The Bushnell Performance Optics group is beginning to take advantage of improved processes and synergies among its brands to grow its European business. Orders taken at its two contiguous Bollé and Serengeti stands at the recent Silmo fair in Paris were more than 6 times higher than those taken one year earlier, partly because customers were led from one stand to the other, and offered good demonstrations of new sunglasses such as Serengeti's new ultra-thin lenses with special filters that improve the contrast between yellow and green, while reducing eye fatigue.
Sharing customers has become an all-year-round business for the European salespeople of both brands and those of Bushnell binoculars and telescopes. Furthermore, the establishment of a European warehouse in Rotterdam for the whole group and the more recent introduction of sales forecasting methods have allowed the group to deliver most of its models to European customers immediately, instead of keeping customers waiting for some models for up to 90 days as in the past.
Deliveries of Bollé sunglasses in Europe grew by about 18 percent this year. Those of the more technical Serengeti line of sunglasses nearly doubled, representing about 30 percent of Bushnell's total revenues in the continent, as compared to only 5 percent prior to the US brand's acquisition in the past year. Serengeti's European presence was previously limited mostly to the UK.
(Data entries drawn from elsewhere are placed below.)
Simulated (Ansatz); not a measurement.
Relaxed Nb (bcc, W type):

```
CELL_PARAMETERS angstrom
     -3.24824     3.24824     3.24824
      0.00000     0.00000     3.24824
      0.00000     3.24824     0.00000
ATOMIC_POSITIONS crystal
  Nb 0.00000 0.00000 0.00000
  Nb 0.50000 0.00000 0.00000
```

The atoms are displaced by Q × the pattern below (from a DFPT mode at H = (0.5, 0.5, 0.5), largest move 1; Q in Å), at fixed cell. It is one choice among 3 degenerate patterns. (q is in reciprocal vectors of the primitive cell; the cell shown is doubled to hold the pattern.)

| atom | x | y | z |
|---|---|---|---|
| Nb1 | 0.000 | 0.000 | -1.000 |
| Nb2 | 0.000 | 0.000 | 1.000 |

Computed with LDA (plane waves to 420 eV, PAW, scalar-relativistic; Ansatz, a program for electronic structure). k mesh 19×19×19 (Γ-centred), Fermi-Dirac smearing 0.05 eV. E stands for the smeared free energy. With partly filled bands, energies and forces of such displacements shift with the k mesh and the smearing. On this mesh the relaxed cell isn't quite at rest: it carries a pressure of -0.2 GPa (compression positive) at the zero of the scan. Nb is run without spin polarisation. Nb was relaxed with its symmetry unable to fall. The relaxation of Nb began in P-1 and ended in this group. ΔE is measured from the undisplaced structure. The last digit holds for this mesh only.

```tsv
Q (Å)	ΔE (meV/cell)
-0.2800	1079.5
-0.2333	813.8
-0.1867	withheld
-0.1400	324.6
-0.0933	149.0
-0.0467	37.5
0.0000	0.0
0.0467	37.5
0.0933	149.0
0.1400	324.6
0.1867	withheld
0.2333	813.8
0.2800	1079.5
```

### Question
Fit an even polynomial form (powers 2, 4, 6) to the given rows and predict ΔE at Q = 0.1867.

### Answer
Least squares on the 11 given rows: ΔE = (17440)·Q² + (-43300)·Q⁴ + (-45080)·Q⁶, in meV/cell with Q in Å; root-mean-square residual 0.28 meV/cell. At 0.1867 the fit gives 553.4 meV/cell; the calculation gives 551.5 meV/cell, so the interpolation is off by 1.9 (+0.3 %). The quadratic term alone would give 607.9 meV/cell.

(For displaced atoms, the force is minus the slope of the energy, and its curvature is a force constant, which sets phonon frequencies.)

Bollé made a lot of progress this year also in the USA, particularly in the past few months where Sunglass Hut International stopped offering Oakley's products (see separate article earlier on in this issue). Worldwide, Bollé and Serengeti enjoyed together an overall sales increase of more than 10 percent in 2001, generating good profitability, but the brands' sales in the USA were flat. Sales of Bushnell products dropped by about 5 percent, particularly in the USA, and the situation worsened in the 2nd half of this year, due to the recession, yet the margins were still positive. The whole group will end up with slightly higher earnings this year, but its total revenues will be down to about $220 million, as compared to $230 million in 2000.
Meanwhile, Bollé is considering moving from its French factory to Taiwan the production of its safety glasses, which represented about 15 percent of the brand's sales of $60 million this year. The number of employees at the Oyonnax plant should remain at about 112 as the manufacture of Bollé sunglasses may then be made more in-house, instead of being partly subcontracted in the region.